These cookies are on the verge of being an everything-but-the-kitchen-sink scenario – there is assam tea powder, miso paste, brown butter, and about four kinds of chocolate. As I was making these cookies, I started out with making a giant vat of brown butter, threw some miso into that, and as I was whipping that with my eggs and brown sugar, I saw a small container of assam tea powder that I was going to use for something else, and decided to throw those in as well. I was between either doing a milk tea-type of cookie or a miso-brown butter-chocolate chip situation, so I figured, why not just combine the two? For those of you who have never had assam tea, it is a black tea that has deep earthy and malty notes. It pairs gorgeously with chocolate, while miso milk tea is actually one of my personal favorite combinations, so it all does work in a very jumbled together way. The assam and miso both play off of the chocolate and brown butter in different ways – there is a fragrance from the tea and brown butter, the miso adds that salty contrast, while the four different kinds of chocolate(dark, milk, semi-sweet, and blonde), all compliment the assam and miso and it all somehow comes together. I usually don’t like to feature more than 3 ingredients in a dessert at the risk of everything overpowering one another, but this cookie is one of those rare exceptions, because the miso, brown butter, assam tea, and four kinds of chocolate all come together to just be a dessert flavor bomb of a cookie!
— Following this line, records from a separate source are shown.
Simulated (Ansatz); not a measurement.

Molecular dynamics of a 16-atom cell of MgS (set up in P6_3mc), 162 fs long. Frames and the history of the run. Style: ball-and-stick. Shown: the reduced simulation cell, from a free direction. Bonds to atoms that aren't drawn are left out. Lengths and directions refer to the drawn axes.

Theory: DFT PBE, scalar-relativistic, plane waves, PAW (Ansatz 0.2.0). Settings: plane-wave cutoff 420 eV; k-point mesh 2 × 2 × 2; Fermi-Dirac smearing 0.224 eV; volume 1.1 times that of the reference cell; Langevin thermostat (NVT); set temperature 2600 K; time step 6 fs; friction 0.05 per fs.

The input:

For the recipe itself, we start with brown butter. The trick behind making brown butter is to heat the butter low and slow until it begins to turn a brown color – it should smell kind of like how those yellow butterscotch candies in the cellophane wrappers tastes if that makes sense? One challenge with using brown butter in a cookie dough is that you usually want to start your cookie dough off by whipping cold butter so that it will aerate. Brown butter, freshly made, is a hot liquid. So you have two options: chill down the brown butter so that you can whip it, which takes time, or you can start by whipping sugar and eggs directly into the brown butter to bring down the temperature faster. I opted for the latter, since I refrigerated my cookie dough overnight anyways, and I did not want to extend the waiting time on this recipe more than needed. I usually add the chocolate last, after the flour, leaveners, and assam tea, to a recipe, since I do not want my chocolate chips to melt into the dough. Overall, for a cookie recipe, I would say that there is a little more technique involved, since you are making brown butter, and you are also moderating the temperature of the dough to avoid melting your chocolate into the dough prematurely, but the cookies themselves are delightful and one of my new personal favorites. They are very addicting!
For the dough:
2 sticks unsalted butter, browned
1 1/2 cups light brown sugar
1/2 cup granulated sugar
2 eggs
2 tbsp white miso paste
3 tbsp assam tea powder
1 tsp vanilla extract
2 1/4 cups all-purpose flour
1 tsp baking soda
1 tsp baking powder
1/4 cup white chocolate chips
1/4 cup blonde chocolate, coarsely chopped
1/4 cup semi-sweet chocolate, coarsely chopped
1/4 cup dark chocolate, coarsely chopped
In a mixing bowl, carefully whip the brown butter, brown sugar, granulated sugar, eggs, miso, tea powder, and vanilla together until combined. The brown butter, if freshly made, will be extremely hot, so if you need the hold the bowl at any point, please cover your hands to avoid burning them. In another bowl, sift the flour, baking soda, and baking powder together. Toss the chocolate into the flour mixture as well. Once the exterior of the brown butter bowl is no longer warm to the touch, fold the flour-chocolate mixture in to form your dough. Refrigerate the dough, covered, for at least 5 hours, before scooping out balls(roughly 3 tbsp per ball) of it. Place each dough ball about 2-inches apart from one another on a lined sheet tray. Then bake at 375 degrees F for 14 minutes, rotating the sheet trays halfway through the baking process to guarantee even baking.